At first I thought this was simply because the Dutch are too practical for high heels. But that practicality fails to explain things like why coffeeshops don't actually sell coffee. Then I reasoned that mayhaps it was because Dutch women are already so tall that any extra height would put them at a disadvantage, because then they would be taller than the men. I revoked that theorem after running into a few belly buttons.

But now that I've been to a few borrels, I can comfortably state that the reason high heels are hard to find is because you can't stand in them for more than an hour, tops. And borrels can last a while.

Borrels, or borreltjes if you want to be cute, are informal get-togethers, complete with nibbles and drinks. They are usually held by your colleagues and co-workers, rather than your friends (though it helps to be friends with the people you work with), and the distinction is made from a circle party by the fact that everybody is standing. The special tables made for eating from a standing position are usually scattered around, although some of most informal ones don't even have those. You stand, and talk, and eat, but always standing. In fact, you'd better be dead before you're not vertical.

Which wouldn't be so bad if it were just a little while--twenty, thirty minutes. But the prevailing philosophy seems to be that as long as someone else paid for the beer, you might as well finish it, and thus borrels last as long as it takes the most sober man to get buzzed. The Dutch, being Europeans, drink their beer like all the other Europeans, not Americans, which is another way of saying that they sip, rather than glug. Slow drinking and tall guys...you do the math.

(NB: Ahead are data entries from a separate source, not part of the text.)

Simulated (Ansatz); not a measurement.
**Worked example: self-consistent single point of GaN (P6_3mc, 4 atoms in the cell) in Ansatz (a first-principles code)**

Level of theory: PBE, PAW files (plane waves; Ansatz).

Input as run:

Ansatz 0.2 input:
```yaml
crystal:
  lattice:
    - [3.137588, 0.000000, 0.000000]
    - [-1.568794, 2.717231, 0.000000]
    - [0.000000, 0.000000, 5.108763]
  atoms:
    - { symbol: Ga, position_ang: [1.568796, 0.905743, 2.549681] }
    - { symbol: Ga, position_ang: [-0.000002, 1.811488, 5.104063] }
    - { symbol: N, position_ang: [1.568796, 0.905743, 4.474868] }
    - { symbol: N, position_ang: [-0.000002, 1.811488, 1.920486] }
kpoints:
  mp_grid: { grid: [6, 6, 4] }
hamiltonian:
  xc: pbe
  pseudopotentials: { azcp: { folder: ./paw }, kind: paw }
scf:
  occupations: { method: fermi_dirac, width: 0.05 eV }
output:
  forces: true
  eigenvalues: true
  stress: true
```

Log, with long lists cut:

Because these get-togethers are relatively impromptu in nature, then--meaning "arranged less than a month in advance"--it behooves women not to wear heels on the off chance that they might be invited to, or drawn into, one and end up standing for hours on end. And that would just be painful.

1 comment:

  1. I think the other reason is not only would Dutch women become taller then the men but they would also be hitting their heads on the ceiling and every door frame they walked through.